Dan Farber: Now as I understand it, Oxfam GB is a rather large organization in fact.

Simon Jennings: Yes, Oxfam GB is about twice the size of the second largest Oxfam in terms of revenue, and was in fact the original Oxfam, if you like, starting in 1942 during the war. The organization's got 5,300 employees around the world, we operate in 70 countries, this is Oxfam GB I'm talking about here, and we have about 144 offices that staff work out of in those countries. My responsibilities are therefore, at a very operational level, from an IT perspective, is four thousand PCs have to work on Monday morning. Of course it's much more complicated than that because really, it's about ensuring the business processes of the organisation can operate efficiently and effectively around the world.

DF: It seems that innovation for you is not just technology, it can be process, it can be organizational, it can be products such as the [Oxfam] bucket.

SJ: Absolutely. Another good example that happened about two years ago was one of the business challenges that Oxfam faced, was how do we engage with our supporters better? Now, to actually engage with those supporters in a new way was the problem. And the solution was a thing called the Oxfam Unwrapped catalog. What we have is a catalog of products like mosquito nets, camel, water tank, desk, and people can now fund that desk. They can buy a gift for a friend which is a card that they get given which says "I have bought you a desk in a school" and Oxfam will deliver that desk.

Now, the innovation around that catalog was not only that we were enabling the businesses to engage with our supporters more directly, but the way we went about it. We actually now have started a business from scratch two years ago, just over two years ago, and last Christmas we did over £14m revenue and £11m pounds of that was done over the internet. So, the tool, IT, became absolutely critical in order to be able to deliver revenue to the organisation and engagement with our supporters.

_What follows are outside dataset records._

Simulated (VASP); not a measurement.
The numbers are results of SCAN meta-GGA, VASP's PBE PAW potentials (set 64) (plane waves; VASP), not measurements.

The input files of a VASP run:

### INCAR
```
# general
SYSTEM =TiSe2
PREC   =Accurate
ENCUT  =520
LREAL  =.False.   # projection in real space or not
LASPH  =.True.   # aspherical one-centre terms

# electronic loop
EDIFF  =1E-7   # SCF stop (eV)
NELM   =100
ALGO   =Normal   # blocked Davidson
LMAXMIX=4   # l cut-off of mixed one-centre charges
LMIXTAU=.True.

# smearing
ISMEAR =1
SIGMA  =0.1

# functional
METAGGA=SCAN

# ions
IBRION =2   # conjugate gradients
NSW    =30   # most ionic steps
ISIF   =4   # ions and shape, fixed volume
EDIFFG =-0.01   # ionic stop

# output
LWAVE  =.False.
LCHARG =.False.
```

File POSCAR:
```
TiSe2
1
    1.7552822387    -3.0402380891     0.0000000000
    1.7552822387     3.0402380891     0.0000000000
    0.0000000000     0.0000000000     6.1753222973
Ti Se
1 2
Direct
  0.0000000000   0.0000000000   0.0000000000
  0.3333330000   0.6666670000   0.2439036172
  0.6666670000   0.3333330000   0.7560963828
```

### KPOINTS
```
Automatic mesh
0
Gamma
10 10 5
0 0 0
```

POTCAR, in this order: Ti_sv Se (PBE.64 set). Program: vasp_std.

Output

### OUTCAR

DF: Now Oxfam GB is also unique in that you have over 700 stores and a lot of your revenue is generated from those stores. What are the innovations, the technologies and the process management that you're using to effectively get a good yield and get a good return on your investment?

SJ: Well that's a really interesting question because when you start looking at Oxfam's revenue through its trading business we made about £85m revenue last year from the trading business, but we actually made a 31 percent margin on the high streets. That's taking in about £20m to £24m profit, if you like, which we can then put towards our programme overseas. But the proposition, the trading proposition is that we have - we're about the fifth largest retailer in the UK in terms of number of shops - a mixture of donated products, which can be clothing, bric-a-brac, books, and we also have some fairly traded products so we have a warehouse system. So, the technology is very, very slim. We have warehousing which provides and replenishes the stock, sometimes its coming direct from the supplier. We also have some shops with some PCs in but in fact, it's a very strange environment but I think I'm one of the few IT managers that has ever taken epos [electronic point of sale] out of a trading environment, a retail environment. Because, when I first arrived at Oxfam, they'd been doing some experiments with epos. You were spending, in those days, something like five thousand pounds a shop to put epos in and you actually could never reorder your secondhand jumper because it was donated product. So the value of epos was not realizable by the organization so we actually removed it from the shops.

DF: Now you have over 5,000 employees, you have 20,000 volunteers, you have people all over the world in terms of dealing with poverty and starvation. How do you manage that from an IT perspective?

SJ: Effectively there are two real pressures on us. One of which is the delivery of application services to people who are based in offices. And the second one is mobility. If you look at the office delivery we have, effectively, a VPN, with offices on the end of that VPN. We have a central data centre in the UK so all of the applications run in the UK with the exception of Lotus Notes which we have replicated notes servers in each of the offices so that those offices can work should the network go down. We therefore provide all of our financial applications, we provide all of our project management applications from the center. The mobility issue is a significantly different challenge because you've got the normal mobility that people would associate with any operation which is managers moving from office to office. Because we are structured into eight regions we have regional administrative centres who manage between six and 10 countries each. The regional management are often going out to assess what's happening in the field, going to country offices, doing training and evaluations and so on, or hiring people. And of course that means that they are in a mobility world very similar to many organisations in the commercial world.

And our second challenge for mobility is where we're actually going into humanitarian disasters. So in these cases your first stop in the humanitarian disaster is an employee who's arriving saying "there isn't any power, there isn't any water, there isn't any phone line, there isn't any broadband, how do I connect?" And of course there you have to be quite innovative. But, you have to be innovative in a secure way because the purpose of communications for people who are in the field in a humanitarian disaster is two-fold. Both to enable them to communicate and say what's happening and what they need, so they can call on the resources of the organisation. But secondly, to make sure that we have communication to ensure their security. Many of the places the people work are relatively insecure, so you need to make sure that there are at least two forms of secure communication for anybody that's working away from the office in a troubled zone. We did some innovation work a couple of years ago to actually look at how can we produce a product that enables a humanitarian worker to have a laptop and a product that can connect to a satellite so that they can do voice and data. We actually came up with one internally but it was very, very quickly eclipsed by the market. And so we've actually been working with major suppliers. For example, we're looking quite closely at the Inmarsat BGAN product which gives broadband, good, good quality broadband worldwide coverage.